Plot of Implicit Equations
In principle the same method could be used in Mathematica. The problem boils down to determining if a solution to $a=b$ exists somewhere inside each pixel. Here's an oversimplified approach where I calculate $a-b$ for 100 random points within the pixel and see if there are both positive and negative values. If there are, there must be a zero crossing somewhere inside the pixel.
pixelContainsSolution[x0_, y0_] :=
(Max[#] > 0 && Min[#] < 0) &[
Exp[Sin[#1] + Cos[#2]] - Sin[Exp[#1 + #2]] & @@@
Transpose[{x0, y0} + RandomReal[{-0.05, 0.05}, {2, 100}]]]
Image[1 - Table[Boole@pixelContainsSolution[x, y],
{x, -10, 10, 0.1}, {y, -10, 10, 0.1}]]
It's pretty slow - to obtain a nice high resolution plot in a reasonable amount of time would need some optimisations.
Edit
Example of faster code:
data = Compile[{}, Block[{x = Range[-10, 10, 0.0025]},
Exp[Outer[Plus, Sin[x], Cos[x]]] - Sin[Exp[Outer[Plus, x, x]]]]][];
Developer`PartitionMap[Sign[Max[#] Min[#]] &, data, {20, 20}] // Image
That's the best I could go with Mathematica 10.0.2, with PlotPoints->50 and MaxRecursion->4.
ContourPlot[
E^(Sin[x] + Cos[y]) == Sin[E^(x + y)], {x, -10, 10}, {y, -10, 10},
Axes -> True, ImageSize -> Large, PlotPoints -> 50,
MaxRecursion -> 4]
The rendering took about 1 hour with Mathematica eating all my 16Gb Ram. (I'll never try something like this again!)
EDIT
Following Mr.Wizard comment here's a better plot and a better solution. It took just 1m 12s but the Ram utilization peaked to 13GB (beware!):
ContourPlot[
E^(Sin[x] + Cos[y]) == Sin[E^(x + y)], {x, -10, 10}, {y, -10, 10},
Axes -> True, ImageSize -> Large, PlotPoints -> 2000,
MaxRecursion -> 0]
The following is a answer to the original question, without accounting for the last edit.

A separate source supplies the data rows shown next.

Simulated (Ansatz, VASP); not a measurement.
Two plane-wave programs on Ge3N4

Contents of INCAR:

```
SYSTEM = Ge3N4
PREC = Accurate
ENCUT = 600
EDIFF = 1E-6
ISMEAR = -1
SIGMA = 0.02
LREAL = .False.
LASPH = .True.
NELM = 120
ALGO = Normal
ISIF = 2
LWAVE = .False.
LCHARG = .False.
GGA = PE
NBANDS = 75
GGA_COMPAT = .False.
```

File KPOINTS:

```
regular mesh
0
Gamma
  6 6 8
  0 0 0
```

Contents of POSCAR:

The red plot is nice,but I'm not sure what they are trying to show. Inside the solid colored regions the frequency is very high, but the function isn't constant, as an easy check can show:
f[x_, y_] := Exp[Sin[x] + Cos[y]] - Sin[Exp[x + y]]
GraphicsRow[{Plot[f[x, 5], {x, -10, 10}], Plot[f[x, 5], {x, 4.999, 5}]}]
So the red plot is just a simplification of the real one which is better shown in the Mathematica output.